8 Artists Grapple with What It Means to Be Asian American in an Intergenerational Group Show
Installation view of “8 Americans” at CHART, 2021. Photo by Elisabeth Bernstein. Courtesy of CHART, New York.
In March 2021 in Atlanta and Cherokee County, Georgia, a now infamous series of deadly shootings took the lives of eight victims—six of whom were women of Asian descent. This past November, CHART in New York opened “8 Americans,” a intergenerational group show featuring eight Asian American artists, honoring the eight lives lost. On view until January 22, 2022, and curated by gallerist Clara Ha, the exhibited works affirm Asian American experiences without explicitly referencing race. With group shows often highlighting artists’ ethnicities as the primary draw, the political act of refusing to include “Asian” in its title asserts that the term has been used as an exclusionary caveat from white America.
As photos of anti-Asian attacks flooded the media earlier this year, painter and sculptor Tishan Hsu and interdisciplinary artist Antonia Kuo culled today’s information-filled visual outlets to create their abstract artworks. In Breath 5 (2021), a body is submerged in Hsu’s undulating, sculptural landscape, stressing that technology has integrated into our very being. In comparison, Kuo’s collaged images seem slightly more hopeful. Their use of chemical applications degrades images beyond recognition, transforming it into something new. While the humans in Hsu’s oeuvre are stuck and unable to escape, Kuo suggests the possibility of change.
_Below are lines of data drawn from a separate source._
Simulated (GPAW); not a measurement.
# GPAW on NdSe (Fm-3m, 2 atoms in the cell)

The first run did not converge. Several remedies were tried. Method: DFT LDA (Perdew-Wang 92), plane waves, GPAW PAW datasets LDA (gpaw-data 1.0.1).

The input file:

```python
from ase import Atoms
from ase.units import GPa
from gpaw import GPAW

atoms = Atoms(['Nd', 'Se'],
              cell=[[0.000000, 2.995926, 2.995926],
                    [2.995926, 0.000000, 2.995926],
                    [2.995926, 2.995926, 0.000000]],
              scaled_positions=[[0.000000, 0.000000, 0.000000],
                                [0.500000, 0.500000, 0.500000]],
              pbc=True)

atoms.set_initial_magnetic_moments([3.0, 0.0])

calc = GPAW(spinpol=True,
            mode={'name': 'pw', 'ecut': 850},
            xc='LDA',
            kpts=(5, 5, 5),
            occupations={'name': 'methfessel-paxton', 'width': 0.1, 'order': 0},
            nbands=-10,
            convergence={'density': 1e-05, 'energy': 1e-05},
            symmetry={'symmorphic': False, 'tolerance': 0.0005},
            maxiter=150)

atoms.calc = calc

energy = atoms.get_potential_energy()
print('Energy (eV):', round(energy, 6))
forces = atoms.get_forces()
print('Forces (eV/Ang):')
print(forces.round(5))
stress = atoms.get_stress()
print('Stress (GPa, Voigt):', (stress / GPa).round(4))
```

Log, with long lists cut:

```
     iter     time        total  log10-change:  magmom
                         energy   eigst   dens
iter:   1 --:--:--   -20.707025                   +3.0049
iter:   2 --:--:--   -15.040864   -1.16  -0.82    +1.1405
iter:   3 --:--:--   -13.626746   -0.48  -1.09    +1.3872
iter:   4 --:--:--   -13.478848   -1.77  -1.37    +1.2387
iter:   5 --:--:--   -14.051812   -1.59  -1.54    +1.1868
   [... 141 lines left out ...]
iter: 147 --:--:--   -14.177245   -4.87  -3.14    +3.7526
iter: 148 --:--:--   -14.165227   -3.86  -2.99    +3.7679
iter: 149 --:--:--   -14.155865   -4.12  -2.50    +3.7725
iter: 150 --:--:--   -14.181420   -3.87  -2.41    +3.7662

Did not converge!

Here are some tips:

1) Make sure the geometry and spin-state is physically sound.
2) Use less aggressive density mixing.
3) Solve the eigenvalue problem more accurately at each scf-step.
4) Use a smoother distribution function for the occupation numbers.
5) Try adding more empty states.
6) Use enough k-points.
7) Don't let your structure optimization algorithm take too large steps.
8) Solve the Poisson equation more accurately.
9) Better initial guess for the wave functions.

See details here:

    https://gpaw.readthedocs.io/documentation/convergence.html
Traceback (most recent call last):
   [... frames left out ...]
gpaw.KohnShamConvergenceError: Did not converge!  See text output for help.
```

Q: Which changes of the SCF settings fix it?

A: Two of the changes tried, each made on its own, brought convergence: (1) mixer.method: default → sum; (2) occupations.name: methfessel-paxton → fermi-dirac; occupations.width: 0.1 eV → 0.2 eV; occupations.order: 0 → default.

Hsu and Kuo maintain a sense of unemotive neutrality through abstraction, but painters HyeGyeong Choi and Timothy Lai use figures to evoke pangs of melancholy. Set in her usual brightly colored and fantastical painted environment, Choi’s Ophelia, Quieter and Colder (2021) references the composition of Pre-Raphaelite artist John Everett Millais’s famed depiction of Ophelia. However, the title of Choi’s work suggests an even more tragic fate for the Shakespearian lead. In Lai’s A Question, a Choice, a Question (2021), a mournful, hunched figure lifts the bed covers off of a body slumped below her. Known for his impossible contortions and dreary color palette, Lai creates characters that already seem dead. Both Choi and Lai illustrate a deeply felt despair that, as cultural theorist Anne Anlin Cheng described in The Melancholy of Race (2000), stems from an isolating lack of acceptance experienced by Asian Americans due to race.
The other artists in “8 Americans”—painter Byron Kim, ceramicist Jennie Jieun Lee, multidisciplinary artist Kang Seung Lee, and installation artist and sculptor Jean Shin—all invoke the body in their works as well, specifically skin and its ability to chronicle our lives. From Kim’s “bruise” series, Evidence of a Struggle (2016) and Mineral Multitudes (2016) are two large-scale and near monochromatic paintings that resemble the colors of contusions, evidence of injuries in the process of healing. Jennie Jieun Lee’s Cough syrup on the lips (2019) depicts an abstracted porcelain face; its eyes are covered in blue and purple splotches, suggesting a brutalization.
Both of Kang Seung Lee’s works in the exhibition are titled variations of the word “skin.” One of them, Skin (Young Joon Kwak) (2021), is a graphite drawing of the queer artist and activist who the work was named after. The other, Skin (2021), is a three-channel video featuring the scanned skin of those in Kang Seung Lee’s queer community. Like the drawing, the recorded body scans in Skin are stretched and altered to look fluid. And yet the video loop solidifies Kang Seung Lee’s friends and collaborators as a permanent presence. Meanwhile, in the series “S.O.S.” (2021), Shin gives new skin and life to found hemlock branches by upholstering the fallen pieces with scrap leather. The leather coverings suggest the prospect of telling new stories about the fallen. Each artist’s “skin” reveals adversity and transformation, exhibiting the tenacity of the human spirit.
“8 Americans” speaks to the resilience and power of Asian Americans to move forward in the face of adversity. The exhibited works share personal and collective experiences, including that of exhaustion and uncertainty. These American artists, as the title points to, inscribe their unique histories into the fabric of American culture—their traumas and the possibility of healing.